Lessons for Life
| October 18, 2022Sometimes there are lessons taught in classrooms that don’t show up on school board curricula

The Three “Rs”: Reading, ‘Riting, and ‘Rithmetic. That’s what they told us had to be taught in school. (Obviously spelling wasn’t high on the list). Nowadays, the secular curriculum craze has switched to STEM: Science, Technology, Engineering, and Math.
We Sisters have no problem with any of these subjects (though if the “S” in STEM stood for Schmoozing, we’d definitely be top of the class). But we do know that sometimes there are lessons taught in classrooms that don’t show up on school board curricula or in a teacher’s formal lesson plan book.
Come join us in a classroom where the voices of two generations combine to help young pupils internalize the message of our People’s most tragic — and most heroic — era in modern history. Sign up for an online course in technology and watch one student fail the first assignment — and learn a lesson about who she really is. And peek into a series of classrooms and learn from a master teacher what we really should be teaching our children in school.
Okay, turn the page… class is about to begin….
Marcia discovers...
Lessons from the Shoah
She realized the Holocaust was becoming forgotten — even denied. So our mother, Rose Stark a”h, resolved to preserve the memories. By writing. By speaking.
Now, she’s gone. How do I continue that mission? Through Yom HaShoah presentations at schools. Each time I prepare, I consult mentally with Mommy.
Mommy, I’m second generation. I didn’t live through your horrors, thank G-d. How do I transmit your messages to the next generation?
Her voice pops into my head: Why do you think I wrote about so many recollections? Use my voice!
I pepper each presentation with excerpts from her treasure trove of writings, often opening with an attention-getter borrowed from her:
“How many Jews were killed in the Holocaust?”
“Six million!” shout 200 fifth- and sixth-graders.
“Wrong!” I respond. “There were six million and one.”

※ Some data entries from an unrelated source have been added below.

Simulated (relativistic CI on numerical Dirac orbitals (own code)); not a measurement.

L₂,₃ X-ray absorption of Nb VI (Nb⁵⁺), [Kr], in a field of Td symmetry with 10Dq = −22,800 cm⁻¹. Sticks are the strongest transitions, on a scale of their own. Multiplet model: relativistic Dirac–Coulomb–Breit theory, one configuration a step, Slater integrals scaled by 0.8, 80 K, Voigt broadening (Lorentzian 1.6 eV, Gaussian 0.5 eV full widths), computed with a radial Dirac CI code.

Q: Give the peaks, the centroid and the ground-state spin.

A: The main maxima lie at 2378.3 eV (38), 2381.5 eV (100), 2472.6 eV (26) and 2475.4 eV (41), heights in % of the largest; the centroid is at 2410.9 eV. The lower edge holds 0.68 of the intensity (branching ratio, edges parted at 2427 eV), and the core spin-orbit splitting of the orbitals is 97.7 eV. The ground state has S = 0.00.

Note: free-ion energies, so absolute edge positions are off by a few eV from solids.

I then read from an article my mother wrote, entitled “Six Million and One.” The “one,” Mommy explains, was her mother, Malka — the grandmother after whom I’m named. “My mother — and, for that matter, anyone’s mother — should not become a statistic,” she wrote. “People do not realize what it means when we say six million.” Mommy then describes my Bubby Malka’s many extraordinary acts of chesed in prewar Munkatch.
Thanks, Mommy. That number has now turned into real people for the kids. But I can’t just keep reading to them. How can I convey the horror without traumatizing them? You were so good at speaking age appropriately.